Saturday, May 19, 2012

Sometimes I feel so two-faced.  So caught between two realities.  Mine and the one I have seen and continue to imagine that goes on in countless lives across the globe.  I want new bathroom fixtures, and living room flooring, to upgrade and get caught up in the home improvement and decor obsession our society has, to make things look more beautiful.  But on the other side of my mind, my other face, I ache at seeing homeless children starving, kids with no shoes begging for a chance to go to school, to have a family.  I want to provide all the best opportunities for my children, that they are well-educated and well-rounded, well-read, involved in sports and music and good Christian service opportunities.  And yet on the other side of the world, or maybe on the other side of my city, there is a child who would pray for one opportunity, or just supper.  They have an unimaginable world, a painful daily existence.

How can I even care for the things I have to deal with every day in this world?  Or be wanting of more? ... When  I remember holding a dying child, a mother's heart breaking because of something so simple as clean water.  My mind, my heart, my day gets caught up in my tasks and my family's needs, and their pain doesn't negate the need for what I have to do here, or the joy I can find in planting annuals and making my yard a little more lovely.  But I feel two-faced, torn between trying to creating a middle place for these 2 things to exist.  Does it matter that I think of them and care?  Or say a prayer?  Should I care less for what is in front of me because we are so full and they are not?  I still sit in my comfortable living room and still complain, about getting groceries that I can afford.  Why was I chosen to be born here, to win the life lottery?

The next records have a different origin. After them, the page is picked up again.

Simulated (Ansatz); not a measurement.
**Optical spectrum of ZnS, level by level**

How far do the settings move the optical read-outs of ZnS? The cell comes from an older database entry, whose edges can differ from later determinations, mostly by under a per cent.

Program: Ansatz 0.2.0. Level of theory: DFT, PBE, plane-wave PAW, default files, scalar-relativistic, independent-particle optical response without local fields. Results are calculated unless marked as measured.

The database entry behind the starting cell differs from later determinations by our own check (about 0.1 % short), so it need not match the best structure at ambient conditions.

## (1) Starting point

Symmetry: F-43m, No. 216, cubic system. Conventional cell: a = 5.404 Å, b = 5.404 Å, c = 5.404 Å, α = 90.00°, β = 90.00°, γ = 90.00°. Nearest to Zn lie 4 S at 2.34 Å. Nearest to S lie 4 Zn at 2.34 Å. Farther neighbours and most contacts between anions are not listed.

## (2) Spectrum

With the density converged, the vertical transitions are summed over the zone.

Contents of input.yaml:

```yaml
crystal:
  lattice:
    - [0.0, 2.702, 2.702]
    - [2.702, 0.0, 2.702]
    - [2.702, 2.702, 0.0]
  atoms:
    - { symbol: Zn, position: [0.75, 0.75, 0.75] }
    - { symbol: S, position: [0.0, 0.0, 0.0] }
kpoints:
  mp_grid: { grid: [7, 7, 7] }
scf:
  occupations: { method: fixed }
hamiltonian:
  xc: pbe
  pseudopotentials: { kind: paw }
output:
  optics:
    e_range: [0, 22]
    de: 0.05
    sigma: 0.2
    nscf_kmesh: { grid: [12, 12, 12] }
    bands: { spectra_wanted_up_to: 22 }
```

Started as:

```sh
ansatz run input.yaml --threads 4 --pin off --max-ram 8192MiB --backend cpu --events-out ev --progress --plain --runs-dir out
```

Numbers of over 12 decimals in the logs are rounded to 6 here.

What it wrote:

And yet meeting some in that poverty, they have something we don't.  Yes they are poor, but they have more community, more faith, more need to rely on a God that is so much bigger than they are.  And I can carry on in my self sufficient bubble if I choose to, barely needing to beg for something from God.  Except HIS MERCY, to save me from myself.  HIS GRACE, the need to be completely loved and fulfilled by the joy and peace I can only get from being in HIS PRESENCE.

I can't get that part of Africa out me.  Once you've been somewhere, felt something, it becomes a part of who you are.  But sometimes it feels so caught in between. So big, that how can one person make a difference?  But I see it and read stories of people who are, and want to be one of those people.